Tuesday, April 29, 2014

Farewell Mahmoud, Mon Amour by Rick Richman

...Somewhere along the line, the means and the end got confused. Perhaps it was after the Gaza disengagement produced not peace but new rocket wars. Perhaps it was after the Palestinian failure to complete even Phase I of the three-phase Roadmap, when Condoleezza Rice responded by deciding to “accelerate” it and skip the first two phases. Perhaps it was after President Obama ignored the written and oral promises to Israel from prior peace processes and made new demands on Israel, but none on the Palestinians. Perhaps it was when Kerry decided that, notwithstanding the refusal of Mahmoud Abbas even to endorse a Jewish state as one of the two states in the “solution,” the U.S. should proceed with the process anyway.

Rick Richman..
Commentary Magazine..
29 April '14..

Today marks the official end of the Kerry Process–initiated July 30, 2013 with a White House meeting and State Department press conference proclaiming an effort to achieve a “final status agreement” in nine months; then simply a non-binding “framework”; then just an agreement to talk beyond nine months. The end result: no agreement, no framework, no talks.

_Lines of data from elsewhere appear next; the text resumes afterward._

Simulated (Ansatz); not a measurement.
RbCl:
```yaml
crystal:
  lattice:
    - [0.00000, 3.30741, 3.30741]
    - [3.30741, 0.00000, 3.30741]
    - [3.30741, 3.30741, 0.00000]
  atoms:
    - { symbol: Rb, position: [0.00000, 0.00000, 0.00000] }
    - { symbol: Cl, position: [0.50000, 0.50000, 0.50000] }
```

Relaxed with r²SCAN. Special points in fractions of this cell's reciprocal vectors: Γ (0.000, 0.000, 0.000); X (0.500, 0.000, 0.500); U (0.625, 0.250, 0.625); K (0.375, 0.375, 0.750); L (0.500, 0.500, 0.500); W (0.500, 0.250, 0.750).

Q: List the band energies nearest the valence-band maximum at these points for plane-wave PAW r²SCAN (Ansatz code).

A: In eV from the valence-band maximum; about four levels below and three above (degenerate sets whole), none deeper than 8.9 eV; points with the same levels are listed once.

The concept of a peace agreement with Mahmoud Abbas was always a romantic idea, featuring the triumph of hope over experience, the repeated pursuit of a “peace partner” who kept saying “no,” and the failure of peace processors to understand every part of that answer. If there has been any benefit from the Kerry Process, it’s that it has made it clear that the Palestinians do not want a state–not if it requires recognizing a Jewish one, or releasing the specious “right” of “return” to the state they repeatedly tried to destroy, or an end-of-claims agreement that would actually resolve the conflict. You can’t have a “two state solution” when one of the parties refuses to acknowledge “two states for two peoples” as the goal.

The romance has been a bad romance not just for nine months but ten years. In 2003, Abbas accepted the Roadmap and then later that year bragged to the Palestinian Legislative Council about refusing to dismantle terrorist groups, as the Roadmap required. In 2005, he was given Gaza without a single settler or soldier remaining, announced “from this day forward, there will be no more security turmoil and weapons chaos and abductions, which are not characteristic of our culture”–and then did nothing as Gaza turned into Hamastan in one week.

In 2006, after his corrupt party lost the election, he cancelled all future ones, including his own. In 2007, after Hamas took over half of the putative state, he was reduced to being the mayor of Ramallah. In 2008, he was offered a state on land equivalent to all of the West Bank and Gaza, with a capital in Jerusalem, and he walked away. In 2010, after Netanyahu became the fourth Israeli prime minister to endorse a Palestinian state and implemented an unprecedented ten-month construction freeze, Abbas did nothing for nine months, had to be dragged to the negotiating table in the tenth, and then simply demanded the freeze be continued.

In 2013, he demanded pre-negotiation concessions to return to the table to discuss the Palestinian state that is purportedly his goal, got a promise of prisoner releases as long as he stayed at the table, and made it clear he would leave the table as soon as he finished collecting them. Now he has come full circle, agreeing again to form a government with the terrorist group he promised to dismantle in 2003.

You don’t have to have been a Jewish mother to know this guy was not going to be the guy.


President Obama recently suggested that Israel transfer more land to him, because the next Palestinian leader could be worse. The larger question is why the United States should continue to support creation of a Palestinian state if this is the best leader the Palestinians can present. He has essentially been a concession-reception device–a receptacle for concessions from those with the romantic belief that concessions would produce peace–while never making any concessions himself. In Ari Shavit’s words in Haaretz last week, “There is no document that contains any real Palestinian concession with Abbas’ signature. None. There never was, and there never will be.”

Lost in the process over the past ten years has been the recognition that American support for a Palestinian state was, at least at the beginning, conditional. When President Bush announced U.S. support for a Palestinian state in 2002, he made it contingent on the Palestinians first building “a practicing democracy, based on tolerance and liberty,” with democratically elected leaders and “new institutions” that would promise a peaceful state. A Palestinian state, from an American standpoint, was intended as a means to an end, not as an end in itself.

Somewhere along the line, the means and the end got confused. Perhaps it was after the Gaza disengagement produced not peace but new rocket wars. Perhaps it was after the Palestinian failure to complete even Phase I of the three-phase Roadmap, when Condoleezza Rice responded by deciding to “accelerate” it and skip the first two phases. Perhaps it was after President Obama ignored the written and oral promises to Israel from prior peace processes and made new demands on Israel, but none on the Palestinians. Perhaps it was when Kerry decided that, notwithstanding the refusal of Mahmoud Abbas even to endorse a Jewish state as one of the two states in the “solution,” the U.S. should proceed with the process anyway. In any event, as Ari Shavit’s article last week indicated, the affair is over.